Iranian state media have been acknowledging for weeks that this Friday’s presidential election will have low turnout. Now, it seems as if groups as diverse as pensioners, university students, and middle class investors have all staged protests which featured slogans like, “We have seen no justice; we will not vote anymore.”
Among the latest commentaries to appear in state media outlets, there has been the claim that upwards of 90 percent of students will avoid the polls on Friday. Concordantly, some outlets have also acknowledged that the youth’s embrace of the boycott movement goes hand-in-hand with its embrace of the country’s leading pro-democracy opposition group, the People’s Mojahedin Organisation of Iran (PMOI/MEK).

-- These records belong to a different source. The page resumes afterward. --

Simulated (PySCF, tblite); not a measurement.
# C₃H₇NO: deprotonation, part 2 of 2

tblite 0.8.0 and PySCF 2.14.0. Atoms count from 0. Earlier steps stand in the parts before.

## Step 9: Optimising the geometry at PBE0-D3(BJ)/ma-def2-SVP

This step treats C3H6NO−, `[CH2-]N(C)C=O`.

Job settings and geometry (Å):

A hardline outlet known as the Students News Network reported on Saturday that “this opportunist enemy is recruiting youth on a large scale” and “it is not clear whether we can stop this trend even with thousands of actions.” Years ago, such statements would have been unprecedented in Iranian news outlets that operate at the behest of the government, or with its blessing. Today, they are becoming commonplace and are revealing not only the inroads that the MEK has made in the Iranian society but also the vulnerability of a regime that is struggling to suppress or cover up that phenomenon.
In January 2018, when the Iranian regime found itself in the middle of a weeks-long popular uprising that featured provocative anti-government slogans like “death to the dictator” and “hardliners, reformists: the game is over.” This message, repeated in well over 100 Iranian cities and towns, conveyed a clear rejection of the existing political system and thus an endorsement of the sort of regime change long advocated by the MEK and its parent coalition the National Council of Resistance of Iran.
In March 2019, upon orders from Khamenei, the Iranian judiciary was placed under the control of Ebrahim Raisi. Raisi was one of the key-figures in the 1988 massacre of political prisoners, having served on the Tehran “death commission” that ordered the hanging of thousands of political prisoners. Raisi’s tenure as judiciary chief was defined almost instantly by an escalation in enforcement of repression. The judiciary demonstrated its defiance of international criticism and universal human rights principles by implementing death penalties for certain individuals like the champion wrestler Navid Afkari in spite of global campaigns for clemency.
Afkari was arrested in a major protest that took place in 2018. The scale and persistence of such protests were no doubt additional contributing factors in Khamenei’s decision to call up Raisi to serve as a particularly brutal judiciary chief. And that role was soon put to the test by the outbreak of another nationwide uprising in November 2019, this one encompassing nearly 200 localities.
Confronted with the resurgence of the previous year’s calls for regime change, Khamenei urged Iranian authorities to restore order by any means necessary. The Islamic Revolutionary Guard Corps promptly responded by opening fire on crowds of protesters and killing 1,500 in a matter of days. The crackdown also featured at least 12,000 arrests, and Amnesty International later confirmed that the Iranian judiciary was responsible for “trampling humanity” via months of torture, much of it aimed at securing false confessions and setting the stage for national security crimes that would further discourage cooperation with opposition groups like the MEK.
All of these repressive measures have failed, however. Just two months after the 2019 uprising, Iranians were back out in the streets in more than a dozen provinces, protesting the IRGC’s downing of a commercial airliner and the regime’s subsequent attempt to cover it up. That movement, too, featured familiar slogans and the open endorsement of political goals closely associated with the MEK and the NCRI. The following month, those goals were clarified by an electoral boycott which MEK “Resistance Units” inside Iran had prompted as a means of “voting for regime change.”
That promotion has been occurring on an even larger scale ahead of Friday’s presidential election. In April alone, the Resistance Units reportedly displayed posters, painted graffiti, and staged in-person demonstrations, at risk of severe retaliation, in at least 250 locations throughout Iran. In May, the list of targeted areas expanded to 310, and calls for an electoral boycott continued into this week and are unlikely to stop before the polls close. What’s more, Iranian Resistance activists anticipate that if the boycott is as effective as many expect, it will set the stage for further anti-government protests which may rival the scale of the 2018 and 2019 uprisings.